Oct 21, 2021 - Sale 2583

Sale 2583 - Lot 10

Price Realized: $ 22,500
?Final Price Realized includes Buyer’s Premium added to Hammer Price
Estimate: $ 30,000 - $ 45,000
CARLETON E. WATKINS (1829-1916)
A set of 14 photographs of Big River mills and sweeping scenes of Mendocino, California. Arch-topped mammoth-plate albumen prints, the images each measuring approximately 15 1/2x20 1/2 inches (39.4x52.1 cm.), the mounts 18x23 inches (45.7x58.4 cm.), and slightly smaller, each with Watkins' signature, in ink, on mount recto, and a number, in pencil, in an unknown hand, and provenance documentation, including Judge William Vaughn's credit, in pencil, and Emery Escola's hand stamp, on mount verso. 1863

Additional Details

From the Mendocino Lumber Company; to Judge William Vaughn, Mendocino; then gifted to Emery Escola, Mendocino; by descent to the Present Owners.

In 1863, Carleton Watkins traveled to Mendocino, California. Though there is little documentation surrounding this trip, it is likely that Jerome B. Ford, superintendent of the Big River Mill, may have been the impetus for Watkins' trip to the area. With the growing lumber industry, Ford may have wanted to photograph his burgeoning lumber business. His home is also depicted in Watkins' works from this period. Watkins' approach of traveling to photograph client commissions and taking additional images of the area for commercial sale, may have originated from this trip.

Mendocino's first sawmill, the Gang Mill, was financed by Henry Mieggs at the mouth of the Big River in 1852. The mill was supervised by Jerome Ford and E.C. Williams, and they opened a second mill, Big River Mill, in 1854. The Gang Mill, which is depicted in this group, closed four years after the construction of the Big River Mill. The company was founded by Mieggs as the California Lumber Manufacturing Company (1852-1855) and after undergoing financial difficulties in 1855, it was run by Ford and Williams but renamed the Mendocino Lumber Company (1855-1872). Though undergoing changes in ownership and company names, the sawmills continued operation until 1938.

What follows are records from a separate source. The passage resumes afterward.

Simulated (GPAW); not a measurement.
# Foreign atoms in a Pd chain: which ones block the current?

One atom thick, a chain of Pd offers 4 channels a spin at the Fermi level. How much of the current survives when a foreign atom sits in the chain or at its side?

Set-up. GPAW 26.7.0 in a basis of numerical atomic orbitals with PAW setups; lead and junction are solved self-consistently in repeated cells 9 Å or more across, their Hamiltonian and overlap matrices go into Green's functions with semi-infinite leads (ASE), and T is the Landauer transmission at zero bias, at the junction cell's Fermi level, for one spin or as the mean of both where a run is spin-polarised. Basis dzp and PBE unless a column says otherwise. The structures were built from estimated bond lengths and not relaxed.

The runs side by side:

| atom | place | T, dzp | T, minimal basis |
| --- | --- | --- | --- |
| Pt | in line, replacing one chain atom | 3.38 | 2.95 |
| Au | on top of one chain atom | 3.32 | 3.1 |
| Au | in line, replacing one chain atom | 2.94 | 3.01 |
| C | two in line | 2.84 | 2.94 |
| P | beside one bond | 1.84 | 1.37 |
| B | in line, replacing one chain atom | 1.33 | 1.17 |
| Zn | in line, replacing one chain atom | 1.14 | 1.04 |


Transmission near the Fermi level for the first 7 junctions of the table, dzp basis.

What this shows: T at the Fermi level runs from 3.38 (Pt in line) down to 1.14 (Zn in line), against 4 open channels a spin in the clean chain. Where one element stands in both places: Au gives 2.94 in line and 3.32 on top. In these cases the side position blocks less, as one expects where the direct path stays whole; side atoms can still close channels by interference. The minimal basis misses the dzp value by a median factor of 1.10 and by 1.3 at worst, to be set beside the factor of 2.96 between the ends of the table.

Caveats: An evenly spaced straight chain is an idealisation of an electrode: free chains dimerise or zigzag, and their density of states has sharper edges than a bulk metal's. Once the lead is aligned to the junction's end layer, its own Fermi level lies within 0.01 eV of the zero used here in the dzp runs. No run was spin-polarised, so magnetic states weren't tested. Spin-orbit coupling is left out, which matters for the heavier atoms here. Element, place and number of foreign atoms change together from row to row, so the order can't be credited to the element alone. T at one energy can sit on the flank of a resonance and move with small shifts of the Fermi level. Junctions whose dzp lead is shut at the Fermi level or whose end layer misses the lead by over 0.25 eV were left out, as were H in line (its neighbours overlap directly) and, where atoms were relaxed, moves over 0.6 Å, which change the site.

This group of Watkins' photographs of Mendocino includes photographs of the city's coastal buildings, depictions of the mills along the Big River, including the original Gang Mill and the Big River Mill, and astounding landscape views looking out onto the Big River and Mendocino Bay. Of note are two images of the Big River Mill, one likely taken earlier in October 1863 of the mill and another of the debris of the same mill, which was taken after a fire destroyed the mill on October 17, 1863.

Naef and Hult-Lewis, Carleton Watkins: The Complete Mammoth Photographs (The J. Paul Getty Museum), cat. nos. 384-386, 389, 391-394, 396-399, 409, and 410, pgs. 170-179.